That’s how I think about what I’m trying to do out there in the world. If you think about, at least for The Motley Fool, a company that I hope you’ve gotten to know a little bit over the years, whose purpose is to make the world smarter, happier, and richer. That sounds a lot like a world where we’re trying to make everyone around us thrive. My favorite people in this world, my favorite institutions, my favorite movements and things are as Kip Tindell would say, there to make every one around them thrive. Abundance. Another chapter in Ulrich’s book mentions how to build abundant organizations. That’s the whole purpose of the book. But at an internal level, here a couple of great quotes and this is for you as a leader in your workplace.

Dave and Wendy Ulrich write, “As a leader, you create a more abundant organization when you help employees clarify their personal identity and enhance their signature strengths. And then help them see how those strengths fit with the goals and values of the organization.” They go on to suggest a valuable team exercise, which is to ask team members to describe examples of the strengths, not of themselves, you can do that too, but of the other people on their team. That affirming report generally results in team members bonding more tightly with each other. When you ask a person describe the strength of the other people on this team and then the Ulrich’s bleed that point out from an internal facing standpoint to external with this simple exercise.

And again, I will quote, “A simple exercise is to have all members of your team right down three things they want your organization to be known for, by its best customers in the future. Cluster these answers by themes and then see what percentage of the answers coalesce into the top three categories. Ideally,” they write, “at least 80 percent of the answers will fall into these three top clusters. For example, if there are 15 members of your team, you have 45 total answers. If 30 of these answers fall into the top three clusters of answers, you have a 67 percent shared identity. Repeat the exercise,” the authors write, “until you get close to 80 percent shared identity, which means your team has a shared view of what you want to be known for by your customers.” They asked a beautiful question at the end of that section.
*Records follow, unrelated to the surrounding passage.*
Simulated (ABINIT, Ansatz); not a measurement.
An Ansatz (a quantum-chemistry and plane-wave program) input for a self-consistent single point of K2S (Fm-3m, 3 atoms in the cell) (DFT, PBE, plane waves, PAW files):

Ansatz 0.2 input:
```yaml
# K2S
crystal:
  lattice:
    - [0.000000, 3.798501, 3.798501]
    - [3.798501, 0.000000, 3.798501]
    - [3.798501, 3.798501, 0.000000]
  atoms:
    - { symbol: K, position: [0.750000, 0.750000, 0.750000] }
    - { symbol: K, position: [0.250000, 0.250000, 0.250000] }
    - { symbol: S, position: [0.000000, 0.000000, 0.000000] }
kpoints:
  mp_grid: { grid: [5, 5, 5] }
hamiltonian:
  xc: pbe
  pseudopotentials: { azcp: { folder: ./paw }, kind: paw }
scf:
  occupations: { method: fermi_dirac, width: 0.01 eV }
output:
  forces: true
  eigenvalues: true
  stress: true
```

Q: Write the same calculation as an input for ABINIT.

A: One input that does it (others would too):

I quote here again, Something Borrowed. Here it is, “Are you hiring employees that your customers would want you to hire?” As I start to shut down this point and prepare for our final point, something blue. I’ll mention as well, another little passage in the book near the end. This is from 2010, mind you, not from 2024. This is published 14 years ago, but maybe it will ring true for you in this election year. They wrote, “In political debates, we’re strongly held positions often lead to degrading others’ points of view, civility has too often been replaced by hostility.

As a result, the gears of the political process becomes stuck, and no one benefits. Why is politicians can disagree without being disagreeable, and have tension without contention? Political organization and personal civility shifts the debate from how we differ to how we can come to agreement, from how the other person is wrong, to what we can learn from the other person, and from demeaning others, to respecting them even if we disagree.” I really appreciate those points. Those points were put up on the scoreboard on this podcast some months ago by Arthur Brooks as well in 2023.

The importance of being agreeable, even in disagreement, to having tension without contention, really appreciate that from the Ulrich’s. This is a wonderful book, The Why of Work, it will stand the test of time. It’s certainly been influential, for me it’s one of the Motley Fool’s culture builders over the long term, and I think if you’ve enjoyed some of what I’ve just shared with you borrowed from The Why of Work by Dave and Wendy Ulrich, you might want to check out a copy, and let it influence your actions on behalf of your employees and your customers as a leader of an abundant organization. Something old, something new, something borrowed, and now, something blue. I’m gonna title this, A Study in Blue. There are four blues I want to kick around with you briefly.

Let’s start with the first, blue sky. The term blue sky, when we talk about thinking, it represents boundless optimism, and creativity, free from the constraints of the current realities or limitations. It’s about envisioning what could be, rather than what is. It encourages an open-minded approach to problem-solving and innovation. When I think about those things in my own background, it’s been shared with you on this podcast, Warren Berger, the author of A More Beautiful Question and The Book of Beautiful Questions, he’s been a three time guest on this podcast over the years.

A more beautiful question is all about that blue sky, thinking blue sky the first of our study in blue, blues, blue-sky thinking on the cover of his book, a more beautiful question, it’s just a big question mark on the cover, and guess what color that question mark is? Yes. It’s blue, and when I think more about blue and blue sky, I think of my friend Bill Burke. A year ago, Bill launched his podcast, The Blue Sky podcast. Bill is headed the Optimism Institute. I’m very happy to say I was his first guest. It was March 1st of last year, so congratulations on a first year anniversary coming up in a few weeks for Bill Burke and the Optimism Institute and his Blue Sky podcast.

The line that starts off every one of his podcasts, “There’s always blue sky above, sometimes you just have to get your head above the clouds to see it.” In fact, if you didn’t get a chance to hear me on that podcast, if you want an optimistic pep talk from somebody, I’m speaking here of myself in the third person, who believes that optimism is what has made me successful as an investor. Optimism is a required personality trait. It needs to be laced into your character for you to be a successful entrepreneur. So these things are enabled by the blue sky. The first of my study in blue blues as we transition to the second, I should just mention I was forgetting this, and then somebody pointed this out to me in the investment world, blue sky laws are what protect investors against fraudulent sales practices and securities fraud.

This whole movement started state by state about a century ago. These days many states in the United States have based their blue sky laws on regulations that were put in place decades ago, but it’s all there for clear visibility. Much like the clarity of a cloud lists blue skies. Blue sky embodies both the spirit of unbridled optimism in creating visionary solutions, and the foundational principles of transparency and protection in finance. Blue sky, next, let’s go to Blue Ocean. The Blue Ocean Strategy is a business theory that suggests companies are better off searching for ways to gain uncontested market space, the so called blue ocean, rather than compete head to head with other companies in an existing industry. The authors, W. Chan Kim, and Renee Mauborgne would call that red ocean.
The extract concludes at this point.